Apple Abandons Its Breakable Butterfly Keyboard for Good
Apple has updated its 13-inch MacBook Pro workhorse with all the iterative tweaks and polishes you would expect from a surprise Monday morning laptop reveal. But the announcement's ultimate significance lies less in what the new laptop adds than what it subtracts: Apple has finally abandoned its uncomfortable, vexing, eminently breakable butterfly keyboard.
The butterfly keyboard was a marquee feature of Apple’s innovative, expensive 2015 MacBook, and a gamble from the start. Most consumer keys use a traditional “scissor-switch” mechanism. In that system, two criss-crossing pieces of plastic sit under every key and above a membrane; when you press down, they collapse like a beach chair and register your stroke. Scissor-switches became standard largely because they’re quieter and have a lower profile than their clickety-clack mechanical keyboard cousins.

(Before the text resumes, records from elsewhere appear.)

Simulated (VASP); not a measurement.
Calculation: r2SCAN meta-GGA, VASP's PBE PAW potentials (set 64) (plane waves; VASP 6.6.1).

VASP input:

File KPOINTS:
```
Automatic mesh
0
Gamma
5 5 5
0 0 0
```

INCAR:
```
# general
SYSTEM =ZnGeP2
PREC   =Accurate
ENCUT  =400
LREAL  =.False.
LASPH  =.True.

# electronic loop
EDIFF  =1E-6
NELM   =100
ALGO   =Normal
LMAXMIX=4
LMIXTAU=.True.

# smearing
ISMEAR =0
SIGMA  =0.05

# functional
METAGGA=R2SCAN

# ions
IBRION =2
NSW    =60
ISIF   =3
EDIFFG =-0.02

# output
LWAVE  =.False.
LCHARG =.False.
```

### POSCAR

But five years ago, in the space-saving ethos that seemed to inform every product of the late-Ive era, Apple asked, What if the keys were even lower? The butterfly keyboard was its answer. It was 40 percent thinner, in fact, a haircut achieved by swapping in a mechanism that depressed straight down the middle, the plastic supports flapping like wings with every keystroke.